The houses sprang up here largely because the heyday of the Sears home coincided with a population boom in the area, said Barbara Powers, the preservation office's department head of inventory and registration. Fueled by the growth of the rubber industry, Akron's population jumped from 69,000 to 208,000 from 1910 to 1920, and many of those rubber workers pursued the American dream through the pages of the Sears Modern Homes catalog.
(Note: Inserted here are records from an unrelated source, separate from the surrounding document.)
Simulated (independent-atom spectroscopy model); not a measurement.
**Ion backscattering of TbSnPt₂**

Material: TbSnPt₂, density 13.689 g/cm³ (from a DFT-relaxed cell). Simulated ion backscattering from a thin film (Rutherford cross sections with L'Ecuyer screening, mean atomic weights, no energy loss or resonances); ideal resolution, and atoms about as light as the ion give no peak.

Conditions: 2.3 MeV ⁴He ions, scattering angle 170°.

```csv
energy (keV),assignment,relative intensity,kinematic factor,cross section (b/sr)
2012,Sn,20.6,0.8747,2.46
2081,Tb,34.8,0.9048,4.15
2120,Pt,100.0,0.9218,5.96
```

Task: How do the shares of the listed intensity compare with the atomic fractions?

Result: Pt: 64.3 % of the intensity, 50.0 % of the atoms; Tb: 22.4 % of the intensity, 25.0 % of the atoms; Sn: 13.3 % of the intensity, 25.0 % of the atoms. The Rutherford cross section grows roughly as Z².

Sears' business was so brisk here, in fact, that the company chose Akron as the site for its first Modern Homes sales office in 1919. By 1930 the country was dotted with 48 sales offices, where customers could work with salespeople to modify floor plans and customize their orders, according to "Houses By Mail," the Sears home bible written by architectural historians Katherine Cole Stevenson and H. Ward Jandl.
Kits were affordable
Sears wasn't the only mail-order company in the housing business, Powers said, but it was the pre-eminent one. Its affordable kits included everything needed to assemble the house on site, from lumber to door hinges.
The pieces were sent by rail cars in staggered shipments timed to arrive when they were needed. The lumber was precisely cut in the factory, the pieces were numbered and the instructions were detailed, saving construction time and labor costs. A small house could go up 40 percent faster than a comparable home, Stevenson and Jandl wrote in their book.
The quality of Sears' materials set its houses apart from other mail-order sources, Powers said. The houses were designed by architects, so they were characterized by well-considered floor plans and often by attractive architectural details such as bookcases, fireplace nooks and leaded-glass windows. "They were seen as good-quality, solid housing," she said.
That's been borne out by how well Sears houses have held up over the decades, Gordon said. And that quality, he said, gives Sears homes a certain cachet.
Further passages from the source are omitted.